June 7, 2017
Ocean Conference: Increasing economic benefits
To small islands developing States and least developed countries and providing access for small-scale artisanal fishers to marine resources and markets

Intervention of His Eminence Peter Cardinal Turkson,
Prefect of the Dicastery for Promoting Integral Human Development,
Head of the Delegation of the Holy See to the
United Nations Conference to Support the Implementation of SDG 14:
Conserve and Sustainably Use the Oceans, Seas and Marine Resources
for Sustainable Development

Partnership dialogue 5:
Increasing economic benefits to small islands developing States
and least developed countries and providing access for small-scale artisanal fishers to marine resources and markets

New York, 7 June 2017

Mr. Chair,

The Holy See welcomes the opportunity to share its thoughts on increasing economic benefits to Least Developed Countries (LDCs) and Small Island Developing States (SIDS) and on providing access to marine resources and markets for small-scale fishermen. The SAMOA Pathway Outcome Document is important to this discussion.

In considering the economic benefits to SIDS and LDCs from their ocean-related businesses, such as fishing and aquaculture, tourism, plant marine living resources and biotechnology, my Delegation would like to underline three points.

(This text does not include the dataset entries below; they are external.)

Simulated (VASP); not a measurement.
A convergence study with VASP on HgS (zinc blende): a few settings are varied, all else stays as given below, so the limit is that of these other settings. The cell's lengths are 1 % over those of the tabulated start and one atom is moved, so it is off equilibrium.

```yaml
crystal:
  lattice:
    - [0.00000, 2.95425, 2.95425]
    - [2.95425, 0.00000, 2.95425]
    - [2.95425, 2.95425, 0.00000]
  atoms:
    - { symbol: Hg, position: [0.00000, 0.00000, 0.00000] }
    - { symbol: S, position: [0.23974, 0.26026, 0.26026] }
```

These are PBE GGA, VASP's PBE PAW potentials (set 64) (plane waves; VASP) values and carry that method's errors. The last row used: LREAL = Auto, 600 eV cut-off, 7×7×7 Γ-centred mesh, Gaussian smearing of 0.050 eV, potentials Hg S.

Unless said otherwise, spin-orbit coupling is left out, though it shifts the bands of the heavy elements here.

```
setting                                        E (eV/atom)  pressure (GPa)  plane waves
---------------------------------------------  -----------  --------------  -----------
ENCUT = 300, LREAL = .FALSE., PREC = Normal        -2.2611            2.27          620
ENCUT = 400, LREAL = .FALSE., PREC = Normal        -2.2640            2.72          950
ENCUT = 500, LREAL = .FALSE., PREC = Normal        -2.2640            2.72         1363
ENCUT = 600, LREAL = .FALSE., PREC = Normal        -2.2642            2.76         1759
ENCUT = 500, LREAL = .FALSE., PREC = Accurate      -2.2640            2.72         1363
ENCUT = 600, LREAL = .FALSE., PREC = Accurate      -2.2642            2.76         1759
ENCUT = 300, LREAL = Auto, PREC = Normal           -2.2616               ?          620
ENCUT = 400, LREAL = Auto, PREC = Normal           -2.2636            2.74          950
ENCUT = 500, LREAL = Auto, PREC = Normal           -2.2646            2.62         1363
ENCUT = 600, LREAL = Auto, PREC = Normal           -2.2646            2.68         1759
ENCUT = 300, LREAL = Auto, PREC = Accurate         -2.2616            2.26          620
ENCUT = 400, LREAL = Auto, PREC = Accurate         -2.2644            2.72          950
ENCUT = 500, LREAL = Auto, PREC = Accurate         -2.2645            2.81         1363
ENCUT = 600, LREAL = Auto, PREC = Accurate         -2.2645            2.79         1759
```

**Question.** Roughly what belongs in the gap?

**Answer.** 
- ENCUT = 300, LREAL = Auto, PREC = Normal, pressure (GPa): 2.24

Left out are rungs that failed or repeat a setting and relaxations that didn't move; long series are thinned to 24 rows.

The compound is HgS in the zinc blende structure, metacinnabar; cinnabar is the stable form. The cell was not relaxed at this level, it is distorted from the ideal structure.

First, it is correct to think of these businesses as micro, small and medium-sized enterprises (MSMEs). In this regard, my Delegation wishes to refer to the important work being done by the UN Commission on International Trade Law (UNCITRAL). In 2011, UNCITRAL determined that there was no coherent set of global legal and regulatory measures that could promote financial inclusion, or microfinance, for MSMEs. In 2014, an UNCITRAL Working Group began to focus on creating and enabling a business and legal environment for this type of activity, in particular those MSMEs in developing economies. An important aspect of the work thus far has been on enabling businesses that operate outside the legally regulated economy to become part of it.

Second, regional cooperation to bolster the economic interests of SIDS and LDCs is very important to have greater access to financing for development and greater market clout, thereby attracting greater investments and promoting virtuous business models and a healthy formal business and legal environment.

Third and lastly, my Delegation is convinced that “man is the source, the center and the purpose of all economic and social life.”[1] It follows that, in today’s global society, it is essential that “we continue to prioritize the goal of access to steady employment for everyone,”[2] including for small-scale artisanal fishers. As Pope Francis wrote in his Encyclical Letter Laudato Si’, “[t]o stop investing in people, in order to gain greater short-term financial gain, is bad business for society.”[3] Moreover, we need to reject any conception of the market that would suggest that problems can be solved simply by an increase in the profits of companies or individuals.

Mr. Chair,

The greatest resource of SIDS and LDCs is their people, with their rich cultural and religious traditions. Their economic growth will depend on models of development and business that are inspired by universal solidarity and by the ethical imperative that no one should be left behind.

Thank you, Mr. Chair.


1. Second Vatican Council, Pastoral Constitution on the Church in the Modern World, Gaudium et Spes, 63.
2. Pope Benedict XVI, Encyclical Letter Caritas in Veritate, 32.
3. Pope Francis, Encyclical Letter Laudato Si’, 128.